Let me reiterate this. This two evolution issue occurs in any probabilistic theory, so this is really just a problem with probabilistic theories is it not?

That's what I think I've said about 5 times now. It's not specific to QM - any theory with two forms of evolution which can't be reconciled into one seems obviously self-contradictory because you get different results depending on which form of evolution you apply. So I don't see how such theories even make predictions.
 
  • #137
akvadrako said:
That's what I think I've said about 5 times now. It's not specific to QM - any theory with two forms of evolution which can't be reconciled into one seems obviously self-contradictory because you get different results depending on which form of evolution you apply. So I don't see how such theories even make predictions.
You might have said it a lot but you haven't really shown the contradiction or how these theories are not predictive. Quantum Mechanics and Statistical Mechanics clearly are predictive. Could you give an example of such a contradiction in a specific scenario?

If it's easier just show the contradiction in a classical statistical model like any kind of Stochastic process. You're claiming a contradiction in abstract. Please provide a concrete example.
 
  • #138
Minnesota Joe said:
Yeah, I have to remain agnostic about whether or not it is circular, given what we discussed earlier, until I know more. I should probably read his paper, because he certainly didn't go into any detail in his book. I think he ought to have mentioned it, frankly. All I was arguing is that, given that he believes it at least I understand his project better.

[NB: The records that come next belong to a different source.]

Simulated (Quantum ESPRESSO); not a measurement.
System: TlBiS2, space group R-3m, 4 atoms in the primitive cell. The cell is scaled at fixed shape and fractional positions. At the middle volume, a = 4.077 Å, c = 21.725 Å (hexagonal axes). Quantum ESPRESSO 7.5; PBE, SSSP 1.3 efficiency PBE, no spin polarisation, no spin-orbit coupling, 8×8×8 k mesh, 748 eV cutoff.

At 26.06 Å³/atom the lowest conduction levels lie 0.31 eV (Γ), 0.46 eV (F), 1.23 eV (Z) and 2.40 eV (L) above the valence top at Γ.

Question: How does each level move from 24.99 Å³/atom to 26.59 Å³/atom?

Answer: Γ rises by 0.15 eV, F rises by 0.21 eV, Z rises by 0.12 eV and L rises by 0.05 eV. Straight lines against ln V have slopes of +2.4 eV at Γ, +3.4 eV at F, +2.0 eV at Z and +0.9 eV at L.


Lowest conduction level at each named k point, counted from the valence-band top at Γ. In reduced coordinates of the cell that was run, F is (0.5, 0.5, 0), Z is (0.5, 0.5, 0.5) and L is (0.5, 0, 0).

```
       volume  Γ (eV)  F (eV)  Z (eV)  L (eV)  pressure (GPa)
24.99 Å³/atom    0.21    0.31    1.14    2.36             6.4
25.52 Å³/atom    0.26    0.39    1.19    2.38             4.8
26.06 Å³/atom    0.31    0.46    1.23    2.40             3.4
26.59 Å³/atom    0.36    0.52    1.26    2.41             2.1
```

He claims to do it without density matrices too:
I'd have a read of the papers of Kent and Vaidman (one a critic of MWI, the other a proponent) which for similar reasons find Carroll's derivation flawed.

https://arxiv.org/abs/1408.1944http://philsci-archive.pitt.edu/14389/
 
  • #139
akvadrako said:
It's not specific to QM - any theory with two forms of evolution which can't be reconciled into one seems obviously self-contradictory because you get different results depending on which form of evolution you apply.
But there is no contradiction in QM: Unitary evolution applies only to isolated systems, and Born's rule (with some form of collapse) only to measured systems. The latter are clearly not isolated. Thus the two forms of evolution apply to disjoint contexts. How could they ever be contradictory?
 
  • #140
A. Neumaier said:
But there is no contradiction in QM: Unitary evolution applies only to isolated systems, and Born's rule (with some form of collapse) only to measured systems. The latter are clearly not isolated. Thus the two forms of evolution apply to disjoint contexts. How could they ever be contradictory?

If there is a rule about when one can apply either form of evolution than it's fine. I'm saying there needs to be such a rule - it can't be a subjective thing.